Event Propagation. The process of local event delivery and propagation is the responsibility of the field dock. When an event is generated the dock sends the event to any local agent that has subscribed to that event. In order to subscribe to an event, an agent uses the dock's event interface to tell the dock the type and the name of the event in which it is interested.

Controlled Site Access and Abstraction. The final function performed by the field dock is controlled access to the underlying site. All operations that can be performed on a site are directly exported in the field dock's interface or they are indirectly exported through specific agents performing a defined task in response to the occurrence of a specific event or event pattern. Examples of the former include the registry interfaces and the event interfaces of the field dock described above. An example of the latter is an agent that resides at a site and adds an icon to the desktop whenever an application is added to the site. This agent provides an indirect interface to the user's desktop. The indirect interfaces created by the field dock's registry and event system can be quite sophisticated. For example, an agent could create an indirect interface to the site's file system by registering for specific events that semantically denote file operations, and then map these events into the file system itself.

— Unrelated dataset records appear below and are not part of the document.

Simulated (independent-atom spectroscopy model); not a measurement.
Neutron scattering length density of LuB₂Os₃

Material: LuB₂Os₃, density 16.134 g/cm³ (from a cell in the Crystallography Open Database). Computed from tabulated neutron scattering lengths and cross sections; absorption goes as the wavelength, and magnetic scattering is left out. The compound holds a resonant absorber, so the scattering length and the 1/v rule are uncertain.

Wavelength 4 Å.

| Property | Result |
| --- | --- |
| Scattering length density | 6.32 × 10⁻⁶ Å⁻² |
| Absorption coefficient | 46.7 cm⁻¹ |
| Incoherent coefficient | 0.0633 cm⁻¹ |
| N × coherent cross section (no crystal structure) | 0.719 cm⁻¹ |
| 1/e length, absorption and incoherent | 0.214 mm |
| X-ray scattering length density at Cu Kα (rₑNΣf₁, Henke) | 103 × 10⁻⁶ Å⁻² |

As a result of these controlled interfaces the consumer site is afforded some level of security. Agents that come from external, untrusted sources will only be allowed access to these controlled interfaces. The consumer has full control over which interfaces are made available and therefore can control what operations agents can or cannot perform.

6.1.3  Release Dock

A release dock works in support of producers and resides on a designated site within a software producing organization. The architecture of the release dock shares much of its architecture and functionality with that of the field dock. The release dock maintains a registry of the producer's software releases and provides registry and event interfaces.

A software release in the release dock's registry is a collection of artifacts, such as executables, libraries, documentation, dependencies, and constraints. It also includes the agents responsible for all of the deployment activities, including configuring, installing, maintaining, and de-installing the software.

Like the field dock, the release dock generates events when operations are performed on its registry. These events are used to indicate changes in the state of releases, such as the release of a new software system, a new version of an existing system, or a patch to an existing system.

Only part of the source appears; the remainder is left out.